Photo by Ravi Deepres

Live Design: Can you please describe the set briefly and how it has changed from Manchester to New York?

Rob Halliday: The set is an open stage with a series of flown screens of different materials, each the full stage width and height: downstage a ‘radiant wall’ of a dichroic film, mid-stage a half mirror that can tilt, upstage a mirror with two opening arch doorways, then upstage of that a cyclorama. These are used in various combinations throughout the show. The fascination of the show is how these different surfaces react with each other when used in combination, particularly the two mirrors, which generate a seemingly infinite set of reflections of the dancers. The mirrors also allow the audience to become part of the show—at times we light them so they can see themselves.

LD: How does the lighting work with the set, or how did the set determine the architecture of the lighting rig?

RH: I knew we were going to be quite reliant on crosslight, to be able to sculpt the dancers and pull them out from the screens and mirrors. I also knew they’d want to dance right up to the screens. So in each bay we have two ladders and two low booms: one set immediately downstage off the upstage screen and focused to cut just off it; one set immediately upstage of the downstage screen and focused to cut just off it. 

Photo by Ravi Deepres

In the low booms, we have an ETC Source Four LED v2 as a head-high shot, and another as a shin. They’re there because there was a lot of talk early on about white light, but—as is always the case with ‘white’— you could never quite be sure if one person’s white was the same as another. So we went with the LEDs as they’d allow us to ‘tune’ the white as we needed it. Ultimately, we use them for color extending beyond white, and the ability just to do slow, subtle shifts of color has become a key part of the show.

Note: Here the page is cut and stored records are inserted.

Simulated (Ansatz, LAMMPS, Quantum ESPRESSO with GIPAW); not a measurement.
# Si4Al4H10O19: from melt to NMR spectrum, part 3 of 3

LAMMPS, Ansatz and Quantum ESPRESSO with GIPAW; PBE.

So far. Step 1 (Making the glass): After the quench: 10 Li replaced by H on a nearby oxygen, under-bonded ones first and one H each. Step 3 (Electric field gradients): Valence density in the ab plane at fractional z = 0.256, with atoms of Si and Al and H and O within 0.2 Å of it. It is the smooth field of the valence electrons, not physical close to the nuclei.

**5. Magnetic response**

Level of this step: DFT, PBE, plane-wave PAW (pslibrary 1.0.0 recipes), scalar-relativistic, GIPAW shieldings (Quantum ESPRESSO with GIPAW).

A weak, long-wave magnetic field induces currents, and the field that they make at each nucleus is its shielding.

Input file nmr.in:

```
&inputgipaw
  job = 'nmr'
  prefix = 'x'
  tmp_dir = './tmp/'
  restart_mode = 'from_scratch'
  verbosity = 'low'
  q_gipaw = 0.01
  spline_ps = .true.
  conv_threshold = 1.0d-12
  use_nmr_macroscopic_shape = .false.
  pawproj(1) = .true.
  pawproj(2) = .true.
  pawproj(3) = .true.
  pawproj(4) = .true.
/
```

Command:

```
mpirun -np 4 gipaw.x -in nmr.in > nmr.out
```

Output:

For the same reason, I was keen to use LEDs to light the cyc so we could adapt the white as necessary. This led me back to the Harman Martin Professional EvenLED cyc lighting tiles I first found and used on the Mary Poppins tour some years ago, and which White Light in London had available for our run in Manchester. They proved invaluable as we used them not just for whites, but for deeper colors, and also to graduate and wipe up and down our cyc.

In the original design, we had some lights deliberately focused onto the mirrors, to try to backlight people using the reflection from the mirrors, but in practice this just muddied the image in the mirrors—it made them milky—so all of that has gone now.

Overhead I was keen to use moving lights as far as possible to reduce our need to get to the overhead rig for focus, and, again, to control the light off the screens I knew we needed a shuttering fixture. Though I’ve been a long time fan of the Philips Vari-Lite VL3000 range, here we opted for the Harman Martin Professional MAC Viper Performance partly because it was what the rental companies in the UK had available, and partly because it was physically smaller and quieter, which was important for the units in the auditorium. The Viper also has both shutters and iris in one unit, which became useful.

In terms of lighting the set, we rarely light the set itself but what becomes interesting is the interplay of the set and lighting. For example, the dichroic screen at the front is in many ways a giant red filter. So if you light red behind it, you see black through it—until you open the two rotating discs in the wall so you can see through it, when suddenly this vibrant red appears. It’s at moments like that you realize what a deep understanding of the behavior of these materials Olafur has and how he designed them to work together and with light.

Manchester To New York

LD: What’s on the gear list for New York, and how does it differ from Manchester?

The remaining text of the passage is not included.